People who have heard me give a talk recently will probably recognise much of the content of this post.  Sorry about that!

A week or so ago I finished the roughs for my comic about Mr Punch.  The whole time that I was writing it I was thinking about little else.  When I finished it I experienced a sensation that I have become very familiar with lately.  Addicts call it a moment of clarity. I suppose I am an addict of a kind.  The sensation is that of finding you do not, in fact, live on a tropical island with a deranged puppet and a crocodile but instead in a flat in Peckham.  The dust is swirling about in drifts; the recycling is on the verge of an avalanche and your bed has become a feral nesting place.  Whilst I go all over in my head, the rest of me goes nowhere. So long as I'm working on a story I honestly do not notice.  When I find myself briefly awake and in my own life for a bit I wish I had a bright sword, like the chap in Shadow of the Colossus,  that I could hold up and it would show me just exactly the right path so I didn't feel so lost in the world.  What a useful thing that would be!

I remember that for my first and second books the American publishers insisted on a dust-jacket with a biography.  The biography read, Alexis Deacon was born in 1978, he now lives in London.  Thankfully they didn't mention that in 1978 I was also born in London.  Since then I have been able to pad out my biography somewhat by talking about all the stories I have written or drawn.  Take those away though and you're still left with, Alexis Deacon was born (in London) in 1978, he now lives in London.

Possibly one day something else will happen.

Don't bet on it though.

Here is a story that I sometimes tell myself when I am trying to justify all this lack of action:

When I was small I went on an amazing trip to the United States of America...

We lived in a big apartment building full of exciting people from top to bottom:

 
That's me on the right, third from the top, waving.
Although we lived around all these interesting people, very few came to visit.  The only ones who called by often were the cockroaches...  They were about my size so I liked them.
 
I wanted to make friends with them and have tea parties and such but they weren't really interested in me.  They were only interested in a place called the Roach Motel that we had.  I wanted to go in but they said it was for Roaches only.  I wanted to know what it was like inside but none of them ever came out so I never knew...




 One time I was walking home - we were still in New York but in a smaller place - when I noticed the moon between some buildings.  It was big.




I walked on for a bit and then I looked around and it was still in the sky right above my head though the buildings had totally changed.



I found this disturbing... so I tried to run



But the moon followed me all the way home.



Because New York was freaky we moved to the desert.  There I encountered cacti for the first time.  This is how that went:






It took two days to remove the spines.


Also in the desert, I received a chocolate rabbit for Easter.  At that time in my life I ate only two things


 

Therefore I did not know what to do with my chocolate rabbit.  





I decided the only sensible thing would be to make him my best friend.
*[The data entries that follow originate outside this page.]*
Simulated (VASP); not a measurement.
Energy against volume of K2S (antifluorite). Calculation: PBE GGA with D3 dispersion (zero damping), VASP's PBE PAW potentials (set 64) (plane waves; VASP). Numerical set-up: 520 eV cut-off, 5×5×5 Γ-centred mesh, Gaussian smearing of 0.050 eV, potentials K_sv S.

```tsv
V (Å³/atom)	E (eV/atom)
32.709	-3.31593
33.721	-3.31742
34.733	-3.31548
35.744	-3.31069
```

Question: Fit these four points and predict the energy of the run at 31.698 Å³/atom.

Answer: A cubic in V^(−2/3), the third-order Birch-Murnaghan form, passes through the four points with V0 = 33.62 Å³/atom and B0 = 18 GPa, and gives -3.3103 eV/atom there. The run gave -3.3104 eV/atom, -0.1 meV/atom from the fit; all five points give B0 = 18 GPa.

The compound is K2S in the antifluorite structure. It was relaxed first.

It being the desert though...




...my best friend melted.
So we left the desert.  We went on a grand tour instead.  We saw...



Niagara falls




Giant Sequoias 




The Grand Canyon

...the works.  
It was the most exciting trip I have ever been on in my entire life.  I was two years old.  I remember none of it.  

I hold this trip responsible for my addiction to stories and imagination.  I felt like this is where I belonged, in super exciting things that other people told me had happened to me.  It is a very small step from your aunt Joan telling you that you fell in love with a stuffed Polar Bear in New Mexico to George Lucas telling you that Darth Vader is in fact your father.
Of course lots of people suffer from the same addiction and didn't have anything like this happen to them when they were two.  But it's a nice story.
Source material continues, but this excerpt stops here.